February 21, 2023 ( Newswire) The trend for investing in real estate shows no signs of slowing down, and statistics surrounding the housing market seem to echo this. In the first 3 months of 2022, 9.6% of house sales came through fixing and flipping. This is where someone buys a distressed property and makes improvements so they can sell for a profit.

Also, last year became the highest on record for cash purchases for houses. This indicates there is a bigger appetite for purchasing property purely as an investment rather than to use it as a home.

Real estate statistics from the recent past and present show that in 2020, there were about $500 billion worth of commercial RE transactions in the US. Yet, every real estate project whether it is residential or commercial needs to be financed.

What do real estate projects involve?

Real estate covers a wide area of opportunities and career options, and projects can involve the following:

  • Land development
  • New builds
  • Conversions and repurposing
  • Fixing and flipping
  • Buy to hold
  • Buy to let
  • Commercial & Industrial properties

Repurposing buildings could involve buying a property with the intent to convert it into apartments, or retail units. Whereas buying to let is simply purchasing property as a long-term investment and renting it while you wait for the right time to sell.

Real estate investment can involve simply buying a distressed building at auction and quickly moving it on, or it might mean an ambitious project involving large-scale construction and land development.

How can you raise money for a real estate project?

Any type of borrowing involves some risk if you cannot repay it. And the interest payments and penalties will cut into your profit. You also don't want to be making multiple applications for loans and affecting your credit score negatively.

So, a fail-proof method is needed for funding your real estate project. And a visit to shows that there are at least four solid options for financing a real estate project.

Careful consideration should be taken before any borrowing takes place, and a financial advisor could provide assistance here.

1. Hard money loans

These are very common options for individuals who need a cash injection to start or continue a real estate project. Indeed, they are almost custom designed for the purpose, and house flippers use them as well as major investors.

How much a hard money lender will give you will depend on them. What remains the same from one hard money lender to another is that credit scores aren't important, but leverage is.

Hard money lenders are less interested in good credit, and more in what collateral you have. You will have to leverage your real estate normally to be able to secure a hard money loan.

Benefits of a hard money loan

  • Quick approval
  • No credit checks
  • Fixed rates - good in a high-inflation economy
  • Short term
  • Negotiable rates

Disadvantages of a hard money loan

  • High-interest rates
  • You will be charged points
  • You can lose your property if you fail to repay the loan

Because the interest rate is fixed, you won't need to worry about jumps in inflation, but typically the rates will be higher than conventional loans. The biggest risk with a hard money loan is that you could lose your collateral if you default.

Bridging loans

These are included here because hard money loans are often referred to as bridging loans, and the terms are sometimes interchangeable. Like a hard money loan, a bridging loan is a short-term solution to keep a real estate project moving when cash flow becomes a problem.
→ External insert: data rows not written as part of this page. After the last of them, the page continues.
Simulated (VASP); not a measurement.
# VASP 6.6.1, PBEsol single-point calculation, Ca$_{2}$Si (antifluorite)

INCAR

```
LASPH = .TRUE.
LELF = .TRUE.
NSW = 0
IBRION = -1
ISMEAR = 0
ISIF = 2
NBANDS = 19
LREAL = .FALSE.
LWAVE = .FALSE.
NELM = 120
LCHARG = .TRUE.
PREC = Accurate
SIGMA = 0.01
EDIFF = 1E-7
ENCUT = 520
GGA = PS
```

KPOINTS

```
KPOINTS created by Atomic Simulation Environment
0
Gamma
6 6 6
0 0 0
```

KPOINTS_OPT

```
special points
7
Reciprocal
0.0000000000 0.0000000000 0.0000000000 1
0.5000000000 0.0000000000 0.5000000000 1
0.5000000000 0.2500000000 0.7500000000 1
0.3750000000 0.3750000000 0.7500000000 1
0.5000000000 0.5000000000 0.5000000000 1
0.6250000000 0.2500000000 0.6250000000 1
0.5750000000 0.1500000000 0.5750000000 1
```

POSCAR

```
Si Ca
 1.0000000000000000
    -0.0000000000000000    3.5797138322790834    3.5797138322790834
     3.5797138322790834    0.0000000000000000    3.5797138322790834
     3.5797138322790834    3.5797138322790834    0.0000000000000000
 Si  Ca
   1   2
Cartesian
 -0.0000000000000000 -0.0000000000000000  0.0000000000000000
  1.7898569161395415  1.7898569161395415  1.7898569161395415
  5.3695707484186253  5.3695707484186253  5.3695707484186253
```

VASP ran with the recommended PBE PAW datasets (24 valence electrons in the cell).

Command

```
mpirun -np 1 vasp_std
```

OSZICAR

You can obtain these through different lending sources, but you should pay attention to current interest rates if your loan isn't fixed.

2. Conventional bank loans

Hard money loans are useful for anyone that has a less-than-dazzling credit score and needs cash fast. But, if you know how to maintain good credit and have no concerns in this area, you can approach traditional banks and lenders.

To obtain financing through conventional methods will mean that you have to pass a strict application process and meet the lender's set criteria. They will look at your debts, assets, outgoings, borrowing history, and credit rating.

You will be expected to make a large down payment too. Unfortunately, conventional bank loans for investment properties demand bigger down payments than standard mortgages. Expect to be asked for up to 30% of the purchase price as a deposit.

Benefits of a conventional bank loan

  • Good credit is rewarded
  • Reputable lender and regulated by FTC
  • Competition provides more choice

Disadvantages of a conventional bank loan

  • Interest rates may rise
  • Lending criteria can be strict
  • The bank can foreclose if you default

While you can't negotiate, you may be rewarded for good credit with lower down payments and low-interest rates. But, if you default you can still lose your property.

3. Home equity loans

This type of loan is sometimes known as cash-out refinancing, mortgage refinancing, or in the UK, simply remortgaging. This type of loan allows you to realize some of your equity without having to sell the property.

You can borrow money based on the value of your property and use this to finance your project. If all goes well, you can repay the loan when you sell the investment property and see a profit.

In 2020, 80% of business loans were rejected, 33% of mortgages were said to be declined, and 42% of Americans were rejected for financial products of all kinds last year. This includes credit cards and overdrafts also.

So, to obtain a home equity loan you need to match the lender's requirements including a minimum amount of equity, and credit score.

Benefits of a home equity loan

  • Allows you to finance your investment with your home
  • Many lenders to choose from
  • Low fixed interest rates
  • Can use the loan for any purpose

Disadvantages of a home equity loan

  • You could lose your home
  • You need to take a lump sum

With a line of credit attached to your equity, you can draw money when you need it, but with a home equity loan, you take the full amount in one go. This means that you are paying interest on the total loan from day one. However, you have the freedom to use the money for any purpose.

4. Private money loans

This means borrowing from an individual rather than a corporation and could simply mean your family or friends. You can, of course, find a private investor who is not personally known to you, but often people will get financing from those they know.

Being successful at RE Investment requires certain things to be in place, including finances. A private money loan comes with certain risks.

Benefits of a private money loan

  • Can be acquired through friends and family
  • Terms can be negotiated
  • Credit scores aren't important

Disadvantages of a private money loan

  • Could seriously damage relationships
  • Unregulated
  • Higher interest rates due to the risk involved

If you borrow from your family and then default it could cause more than just friction, you could see your property being foreclosed, and years-long relationships destroyed. However, you can use a private money lender with no links to you, and you can negotiate terms that work for both parties.


All of these lending options are available, and easy to be accepted for as long as you fit the criteria. Hard money loans and private lenders have little need to do credit checks, so these are fail-proof options if you have collateral to leverage.

You can get better interest rates through conventional loans and realized home equity, but you will need to have a good credit score and match the lender's stricter requirements.